Retired Air Force General Robert Lovell is testifying before the House Oversight and Government Reform Committee today, on Benghazi. Lovell’s testimony comes just after it has been revealed that President Obama’s hand-picked speechwriter on the National Security Council, Ben Rhodes, laid out in an email that the “goal” of communications after the attack was to make sure that President Obama and his policies were not blamed.
The administration quickly began blaming a YouTube video for sparking protests that led to the attack. But Gen. Lovell told Congress under oath that the video was never considered a motivator by the military.
U.S. military personnel knew early on that the Benghazi attack was a “hostile action” and not a protest gone awry, according to a retired general who served at U.S. Africa Command’s headquarters in Germany during the attack.
While the exact nature of the attack was not clear from the start, “what we did know early on was that this was a hostile action,” Retired Air Force Brigadier General Robert Lovell said in his prepared statement Thursday morning to members of the House Committee on Oversight and Government Reform. “This was no demonstration gone terribly awry.”
Lovell’s testimony contradicts the story that the Obama administration gave in the early days following the Sept. 11, 2012, attacks on the U.S. Consulate that left four Americans dead, including U.S. Ambassador Chris Stevens.

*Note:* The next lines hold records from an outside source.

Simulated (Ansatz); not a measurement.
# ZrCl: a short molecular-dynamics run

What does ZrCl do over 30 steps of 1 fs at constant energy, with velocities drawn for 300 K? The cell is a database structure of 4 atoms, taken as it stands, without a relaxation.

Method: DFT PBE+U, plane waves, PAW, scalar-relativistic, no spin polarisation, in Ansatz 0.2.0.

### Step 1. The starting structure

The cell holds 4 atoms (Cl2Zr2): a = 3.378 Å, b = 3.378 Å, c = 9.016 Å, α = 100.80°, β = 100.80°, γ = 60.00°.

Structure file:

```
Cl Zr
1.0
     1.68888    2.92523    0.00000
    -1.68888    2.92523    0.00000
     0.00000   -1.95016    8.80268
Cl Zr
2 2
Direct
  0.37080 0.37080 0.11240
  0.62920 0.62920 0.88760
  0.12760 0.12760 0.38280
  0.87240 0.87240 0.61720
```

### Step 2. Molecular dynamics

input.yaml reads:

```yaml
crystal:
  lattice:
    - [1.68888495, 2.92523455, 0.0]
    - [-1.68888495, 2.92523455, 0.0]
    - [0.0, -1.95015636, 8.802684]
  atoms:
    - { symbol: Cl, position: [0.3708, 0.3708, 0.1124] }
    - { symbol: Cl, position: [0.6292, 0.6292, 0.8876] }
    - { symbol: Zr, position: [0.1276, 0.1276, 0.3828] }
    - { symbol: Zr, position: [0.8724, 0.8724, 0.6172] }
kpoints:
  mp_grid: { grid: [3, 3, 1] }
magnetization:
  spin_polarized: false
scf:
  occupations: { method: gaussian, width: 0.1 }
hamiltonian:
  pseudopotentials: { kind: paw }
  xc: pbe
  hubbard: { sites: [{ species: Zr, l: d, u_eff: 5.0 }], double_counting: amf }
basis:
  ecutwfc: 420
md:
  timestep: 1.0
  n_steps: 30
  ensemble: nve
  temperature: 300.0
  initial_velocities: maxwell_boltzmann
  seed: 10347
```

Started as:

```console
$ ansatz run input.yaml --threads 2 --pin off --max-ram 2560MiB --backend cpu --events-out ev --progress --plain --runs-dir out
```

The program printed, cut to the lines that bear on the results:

As deputy director of intelligence for AFRICOM, Lovell would have been in a position to know far more about Benghazi than speechwriter Ben Rhodes. Lovell also testified that the military could have done more, and under questioning from Rep. Jason Chaffetz (R-UT), acknowledged that the State Department was indecisive during the multi-hour attack.
CHAFFETZ: We had assets there in Europe. Did they actually go to the sound of the guns? Did they go into Benghazi?
LOVELL: No, sir, those assets didn’t.
CHAFFETZ: Why not?
LOVELL: There was looking for the State Department and the sense of deference to the desire of the State Department in terms of what they would like to have.
That points directly at Secretary of State Hillary Clinton, whose actions on the night of the attack remain under a veil of secrecy, along with the actions of the president himself.